My first haircut
by Girlinshadows (Theheroiccouplet)
I am a teenager, but I’ve had my very first haircut in 2015. I’ve seen women desperately crying after seeing their hair falling with gravity, gently touching the salon’s floor. You see, once they’ve touched the floor, they can no longer be a part of you, ever again. And the idea of that makes people sad. But for me, it was nothing like that…
My life had been a series of sad moments and disappointments. Sure, it could have been so much worse and there are so many serious problems in this world. But these are my problems, and each person copes differently with their own hardships. In my life I’ve been rejected, neglected and bullied several times. I wasn’t satisfied with my looks, and I hated how I wasn’t good at everything, because I am a damn perfectionist and I am not perfect, so it kills me.

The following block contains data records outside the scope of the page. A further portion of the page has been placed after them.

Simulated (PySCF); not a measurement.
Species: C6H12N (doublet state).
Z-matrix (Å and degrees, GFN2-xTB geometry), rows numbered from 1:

Cutting my hair, did not feel like I was losing a part of myself; It felt like I was finding it. I felt like I was being reborn, like I was cutting off all the ugly moments I’ve been through. And when people ask me what it felt like, all I can say is, “liberating”. I am now free, and ready to leave the past behind me. It’s really not that I’ve changed, I’ve just discovered myself. I am ready to live a new, better life. It took great courage for me to cut my hair. I know it sounds silly, but it’s the truth. I am the type of person that tends to cling and hang on to things, so letting go of something that felt like such a big part of me was a huge decision I had to make. For years, I felt like my hair was the only thing good about me. I got so many compliments about how long and healthy it was. I believed I could hide behind my hair forever, they were my protection, my charms, my everything. But at the end of the day, I’m glad I took the chance, because my hair was not the only good thing about me. I still get compliments on other things, and people finally stopped associating my name with just my hair, and associate it with my talents and personality.
2015, is the year I got my first haircut. 2015, is the year I discovered myself. It is the year when I learned to love my body, the way I look and who I am. I even learned to love my failures, because they’re part of what makes me the person I am today. I learned to love the fact that I am not good at math or chemistry, but at the same time I love how good I am at literature, or at playing the piano or dancing. It is the year when I decided to focus on my writing, because it brings me so much joy. I let go of my hair, and I let go of all the negativity in my life.
As we have a new year coming up, I would like to encourage you all to take more chances like that. Make things happen. Every moment of your life, you must fight to become the person you wish to be some day. I am wishing that all of you, can be as blessed as I was this year. I do wish for things such as abolition of war and mitigation of starvation etc., but I also wish for every individual person to gain the courage and take the extra mile and do something your future self will be proud of, and thankful for. Let’s stop hoping 2016 will be a wonderful year, and instead let’s make sure it will be.